The House of Representatives passed the bill in a 129-1 vote Thursday. The bill allows the office to hire additional staff or contract with third parties with the one-time funding, which would be available through June 30, 2023.

The project is about $500 million over budget and about four years behind schedule.

“This bipartisan audit is about transparency, accountability, and oversight,” House Transportation Finance and Policy Committee Rep. Frank Hornstein, DFL-Minneapolis, the bill’s author, said in a news release. “Minnesotans need answers to why this project is delayed and significantly over budget.”

The office would examine why the project is delayed and over budget; whether there was schedule or funding mismanagement; and whether the Met Council sufficiently examined decisions of routes and designs that have altered project plans and costs. It would assess cost estimating, contracting, negotiations, management and hiring that have resulted in cost overruns or delays.

The bill requires the office and the Met Council to perform a cost-benefit analysis of the project and analyze financial risk of further changes. The office would advise the Met Council and Hennepin County how to avoid overruns and delays, mitigate risks, assure quality and increase transparency.

The extension of the light rail line is supposed to increase service from Target Field Station to Eden Prairie, onward through Minneapolis, St. Louis Park, Hopkins and Minnetonka.

Rep. Erik Mortensen, R-Shakopee, voted against the bill. He did not immediately respond to The Center Square’s request for comment.

Baruch Feigenbaum told The Center Square in an emailed statement he thinks the audit is a positive first step, but it must be conducted by an independent firm with no relationship with the transit agency.

The evaluation should also ask whether the state can take action on any mismanagement, what steps must be taken to get the project back on schedule, and whether an independent oversight board is required for the remainder of the project, he said.

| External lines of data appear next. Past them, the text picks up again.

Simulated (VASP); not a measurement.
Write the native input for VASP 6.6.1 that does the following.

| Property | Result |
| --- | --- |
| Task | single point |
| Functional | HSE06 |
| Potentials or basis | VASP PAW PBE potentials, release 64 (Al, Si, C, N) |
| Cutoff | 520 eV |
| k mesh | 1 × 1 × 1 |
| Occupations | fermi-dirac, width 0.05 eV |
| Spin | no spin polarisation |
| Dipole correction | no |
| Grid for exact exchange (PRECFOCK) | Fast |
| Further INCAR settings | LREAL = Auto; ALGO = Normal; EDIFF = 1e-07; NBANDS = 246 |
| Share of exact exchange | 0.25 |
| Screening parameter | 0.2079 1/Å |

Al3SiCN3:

Minnesota House DFL Caucus Communications Specialist Gina Vega told The Center Square in an emailed statement Friday that the Senate is expected to take up the companion bill next week for a full vote.

“The Governor has indicated he will sign it,” she said.

The request for the special audit is one of nearly four dozen audit ideas lawmakers have in mind for the Office of the Legislative Auditor to conduct this year, and a final list of audits may be available later in March, MPR News reported.